3

Background

I am watching a popular YouTube crash course on machine learning.

At 3:35:50, he mentions that the model is likely overfit, so fits it again with less epochs.

Since he didn't reinstantiate the model, isn't this equivalent to fitting the model with that same data, thereby continuing to overtrain it?

My Question

Assume you have a model created and data ready to go.

You run:

model.fit(train_images, train_labels, epochs=10)
model.fit(train_images, train_labels, epochs=8)

Is this equivalent to running:

model.fit(train_images, train_labels, epochs=18)

Or:

model.fit(train_images, train_labels, epochs=8)

If previously fitted data is overwritten, why does running model.fit a second time begin with the accuracy of the previous model?

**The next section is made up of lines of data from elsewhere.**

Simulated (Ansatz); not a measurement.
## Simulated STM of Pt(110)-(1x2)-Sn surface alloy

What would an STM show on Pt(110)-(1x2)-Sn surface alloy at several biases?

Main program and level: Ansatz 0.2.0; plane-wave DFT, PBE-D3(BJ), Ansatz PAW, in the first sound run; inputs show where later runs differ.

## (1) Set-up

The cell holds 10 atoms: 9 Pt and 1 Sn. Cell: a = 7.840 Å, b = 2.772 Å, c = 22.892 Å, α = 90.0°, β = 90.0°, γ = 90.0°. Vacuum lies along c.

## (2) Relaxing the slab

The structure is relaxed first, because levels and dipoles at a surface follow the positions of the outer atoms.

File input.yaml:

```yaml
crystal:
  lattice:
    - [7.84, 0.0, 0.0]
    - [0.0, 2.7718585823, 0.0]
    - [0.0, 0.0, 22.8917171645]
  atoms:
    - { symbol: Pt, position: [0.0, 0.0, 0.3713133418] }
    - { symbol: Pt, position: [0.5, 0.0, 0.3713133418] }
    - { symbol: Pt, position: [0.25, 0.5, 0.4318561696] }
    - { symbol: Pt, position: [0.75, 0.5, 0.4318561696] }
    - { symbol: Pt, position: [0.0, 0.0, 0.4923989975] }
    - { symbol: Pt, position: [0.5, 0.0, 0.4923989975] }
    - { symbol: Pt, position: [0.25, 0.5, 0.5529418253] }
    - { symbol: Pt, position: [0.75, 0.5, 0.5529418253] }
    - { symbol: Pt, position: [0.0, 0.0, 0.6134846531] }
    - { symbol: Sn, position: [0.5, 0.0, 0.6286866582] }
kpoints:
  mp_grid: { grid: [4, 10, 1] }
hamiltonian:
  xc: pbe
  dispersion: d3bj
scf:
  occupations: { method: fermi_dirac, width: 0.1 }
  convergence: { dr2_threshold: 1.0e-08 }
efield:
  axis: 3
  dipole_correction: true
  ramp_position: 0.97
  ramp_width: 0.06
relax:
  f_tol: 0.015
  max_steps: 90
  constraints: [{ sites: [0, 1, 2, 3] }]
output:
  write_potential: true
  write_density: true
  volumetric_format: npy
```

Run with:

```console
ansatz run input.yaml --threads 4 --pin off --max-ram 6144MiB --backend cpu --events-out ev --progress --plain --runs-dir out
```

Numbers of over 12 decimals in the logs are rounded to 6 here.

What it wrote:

In multiple other questions regarding saving and training models, the accepted solutions are to load the previously trained model, and run model.fit again.

If this will overwrite the pre-existing weights, doesn't that defeat the purpose of saving the model in the first place? Wouldn't training the model for the first time on the new data be equivalent?

What is the appropriate way to train a model across multiple, similar datasets while retaining accuracy across all of the data?

Brice Frisco
  • 409
  • 1
  • 4
  • 15
  • You are right. Fitting for 10 epochs and then 8 epochs is equivalent to fitting 18 epochs. Something weird is going on in the notebook in the video. Perhaps his model is reloaded when he presses play or something. The answer in the referenced question is about scikit learn models and not relevant to keras models. – Björn Lindqvist May 31 '20 at 19:20

3 Answers3

5

Since he didn't reinstantiate the model, isn't this equivalent to fitting the model with that same data, thereby continuing to overtrain it?

You are correct! In order to check which number of epochs would do better in his example, he should have compiled the network again (that is, execute the above cell again).

Just remember that in general, whenever you instantiate a model again it most likely will start with completely new weights, totally different from past weights (unless you change this manually). So even though you keep the same amount of epochs, your final accuracy can change depending on the initial weights.

Are these two commands equivalent?

model.fit(train_images, train_labels, epochs=10)
model.fit(train_images, train_labels, epochs=8)

and

model.fit(train_images, train_labels, epochs=18)

No.

In the first case, you are training your network with some weights X going through all your training set 10 times, then you update your weights for some value y. Then you will train your network again though all your training set 8 times but now you are using a network with weights X+y.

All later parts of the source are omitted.